The El Niño phenomenon: What is it, and how can it affect the rainforest?

08 January 2018 (1993 visits)

When water temperatures in the Eastern Equatorial Pacific, off the coast of Peru, are higher than usual, weather patterns around the world are affected. This phenomenon occurs erratically –every two to seven years- and during periods when ocean temperatures are particularly high the effects throughout the world can be alarming. 

The El Niño warm ocean current gets its name from the time of year when it is usually first detected. It was the fishermen of the Peruvian town of Paita who in the 17th century first noticed that on occasion sea temperatures would rise and fish stocks disappear around Christmastime, when the birth of the Christ Child (“El Niño”) is celebrated by Christians.

During late 2015, unusually high winter temperatures directly attributable to the El Niño effect led to record levels of rainfall in Scotland and northern England, causing serious flooding and the evacuation of residents from more than 5000 homes.

The effects in the Entre Rios, Corrientes and Chaco frontier regions of Argentina, Paraguay, Brazil and Uruguay were even more devastating. Here, more than 150,000 people were displaced by flooding as heavy summer rains caused major rivers to burst their banks.

But the periodic disturbances caused by El Niño to the world’s ocean currents and therefore to its overall weather patterns can also lead to reduced rainfall in some areas, and even drought. Some historians have even linked the El Niño related severe droughts in Asia, Australia, Mexico, southern Africa and other parts of the world with the famine that contributed to the French Revolution in 1789.

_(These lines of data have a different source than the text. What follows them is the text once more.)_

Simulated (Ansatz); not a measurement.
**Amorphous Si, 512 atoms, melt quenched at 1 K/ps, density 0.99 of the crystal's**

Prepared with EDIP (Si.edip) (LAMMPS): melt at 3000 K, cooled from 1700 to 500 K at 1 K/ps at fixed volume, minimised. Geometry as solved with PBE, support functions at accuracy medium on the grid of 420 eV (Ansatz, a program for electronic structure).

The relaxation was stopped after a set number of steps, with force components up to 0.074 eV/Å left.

In Peru, while heavy rains can be expected on the country’s normally arid desert coast during an El Niño year, causing damage to infrastructure and leading to crop failure, in the highland and tropical forest regions precipitation during what is normally the rainy season, from December to March, can often be reduced.

 

During the particularly severe El Niño phenomenon of 1998, the Amazon basin was hit by drought, with wildlife sightings around oxbow lakes and other water sources, including the Tambopata river basin, reported as much higher than usual, as animals emerged from the forests in search of water.